This April, acclaimed Canadian composer, writer, and lyricist Britta Johnson’s Life After returns to the city where it began, in a new production at the CAA Ed Mirvish Theatre. I saw the first professional production back in 2017 at Canadian Stage’s Berkeley Street Theatre and remember being captivated by the fluidity of the staging, the deeply felt yet often funny writing, and the way the songs carried the audience into the heart of the characters’ emotions.
Life After is not your typical musical, focusing as it does on an inner journey – that of 16-year-old Alice, trying to come to terms with the sudden death of her father, famous self-help guru, Frank Carter. The show’s own journey, from first inspiration to its first fully commercial production, is also an absorbing one, so I took the opportunity to find out more, by talking to its creator and some of her collaborators.
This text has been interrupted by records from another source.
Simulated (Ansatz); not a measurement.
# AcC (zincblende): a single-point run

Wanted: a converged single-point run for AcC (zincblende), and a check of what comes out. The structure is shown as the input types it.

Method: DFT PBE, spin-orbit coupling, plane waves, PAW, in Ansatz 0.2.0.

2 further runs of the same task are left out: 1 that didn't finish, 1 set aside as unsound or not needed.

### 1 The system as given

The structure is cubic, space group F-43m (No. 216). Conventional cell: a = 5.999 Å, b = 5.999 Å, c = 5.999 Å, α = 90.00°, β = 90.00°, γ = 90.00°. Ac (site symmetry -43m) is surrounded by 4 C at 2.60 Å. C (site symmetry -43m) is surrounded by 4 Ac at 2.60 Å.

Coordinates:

Coming of age: “It started,” Johnson told me, “when I participated, at age 19, in the Paprika Festival in Toronto – a free program for writers under 21 – as one of their playwrights in residence. I had lost my dad when I was 13, and then, while I was 19, one of my best friends passed away.” In both cases, she told me, she found herself at visitations, feeling so clumsy, not knowing what to do or say. “But also finding the richness of comedy in the situation; so Life After started as a few songs sung from a single character’s point of view at one of these visitations. It wasn’t necessarily about me. I was just processing the complexity of how your reality is temporarily altered when you are actively grieving, and I thought music could help me explore that.”
Very quickly it became a show that wasn’t about her at all. “[It’s about] a family that is SO different from mine, and much more about the texture of coming of age through the experience of grief, and how we can use music to illustrate that specific experience in a way that feels honest and funny and warm, and that’s what I’ve been trying to do. I didn’t even know it would BE a musical when I started.”
First full Life: The first full musical version of Life After debuted at the Toronto Fringe Festival in the summer of 2016, and the show took off from there. As Johnson told me, “I remember at one of our fringe shows, I was onstage playing the piano and I could see everyone in the audience and there was this row that had Matthew Jocelyn from Canadian Stage, Mitchell Marcus from the Musical Stage Company and Natalie Bartello and Linda Barnett of Yonge Street Theatricals (YST) – and I remember looking out and thinking ‘oh, we better nail it tonight!’ I saw them all talking outside the theatre afterwards and very soon after that it all came together.”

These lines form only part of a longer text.